My internal dialogue this morning consisted of, "Quit your whining, Clare. It could be worse," as I was on my hands and knees, grumbling to myself as I sprayed Resolve, and cleaned up sick off the carpet.

For the fourth time today.

And counting.

What you don't know about me, is that I have shards of brilliance. I decided put blankets all over the floor in our family room, so that if my son couldn't make it to the bathroom in time, VOILA! The blanket would save me a clean-up. A blanket! The ultimate vomit catcher! I am brilliant!

Except for when my child, in his sprint off the couch, managed to land on the 12 inches of carpet NOT covered by a blanket.

Oh shards of brilliance, why are you so fleeting?

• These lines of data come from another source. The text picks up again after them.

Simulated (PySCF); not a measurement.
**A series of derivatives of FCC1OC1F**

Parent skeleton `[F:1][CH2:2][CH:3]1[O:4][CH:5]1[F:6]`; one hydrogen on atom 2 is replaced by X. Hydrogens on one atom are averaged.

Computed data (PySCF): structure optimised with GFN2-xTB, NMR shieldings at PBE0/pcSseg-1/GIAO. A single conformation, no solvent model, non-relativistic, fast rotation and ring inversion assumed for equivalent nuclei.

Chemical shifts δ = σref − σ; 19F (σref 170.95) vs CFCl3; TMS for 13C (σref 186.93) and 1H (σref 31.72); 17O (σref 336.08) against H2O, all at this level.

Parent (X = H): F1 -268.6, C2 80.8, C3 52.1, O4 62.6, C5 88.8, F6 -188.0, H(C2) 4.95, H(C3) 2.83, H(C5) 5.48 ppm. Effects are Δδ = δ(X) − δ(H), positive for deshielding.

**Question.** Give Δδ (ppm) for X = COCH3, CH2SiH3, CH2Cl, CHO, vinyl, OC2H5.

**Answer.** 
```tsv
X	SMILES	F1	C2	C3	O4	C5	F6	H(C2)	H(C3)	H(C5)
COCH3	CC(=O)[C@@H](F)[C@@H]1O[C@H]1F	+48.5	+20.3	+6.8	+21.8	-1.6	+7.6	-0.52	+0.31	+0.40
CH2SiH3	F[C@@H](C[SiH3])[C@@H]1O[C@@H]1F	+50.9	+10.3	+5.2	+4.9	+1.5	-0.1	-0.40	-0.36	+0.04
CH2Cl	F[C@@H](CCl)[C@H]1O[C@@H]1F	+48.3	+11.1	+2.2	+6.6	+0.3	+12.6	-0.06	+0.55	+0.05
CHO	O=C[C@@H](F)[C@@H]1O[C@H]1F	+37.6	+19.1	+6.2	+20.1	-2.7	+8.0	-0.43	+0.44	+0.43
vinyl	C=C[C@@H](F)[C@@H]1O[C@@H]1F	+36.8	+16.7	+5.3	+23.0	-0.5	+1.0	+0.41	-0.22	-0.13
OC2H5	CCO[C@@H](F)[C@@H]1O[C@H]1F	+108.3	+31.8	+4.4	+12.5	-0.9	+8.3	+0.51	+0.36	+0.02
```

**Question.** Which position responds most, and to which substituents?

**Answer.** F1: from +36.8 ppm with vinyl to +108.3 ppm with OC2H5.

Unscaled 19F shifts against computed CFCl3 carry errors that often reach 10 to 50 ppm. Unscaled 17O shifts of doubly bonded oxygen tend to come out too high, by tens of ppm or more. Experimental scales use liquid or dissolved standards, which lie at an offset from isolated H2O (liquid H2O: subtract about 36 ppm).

When you become a parent, it's not like all of a sudden you grow this iron stomach. It's not like you're all, "Oh. Someone just barfed/pooped/bled all over me. That's cool. No bigs." Of course you learn to deal, and you grit your teeth, and you breathe through your mouth instead of your nose, and you try so fervently not to let your child see that you are utterly grossed out. Of course it gets a little easier as the years go by and the experience kicks in. Of course your compassionate, protective, mother's heart breaks for your child when he/she is sick.

After all, it's not their fault.

Barf happens.

And it's crucial to keep a poker face through the whole thing.

Because it's your job.

For all the wonderful, you can put up with a little yuck.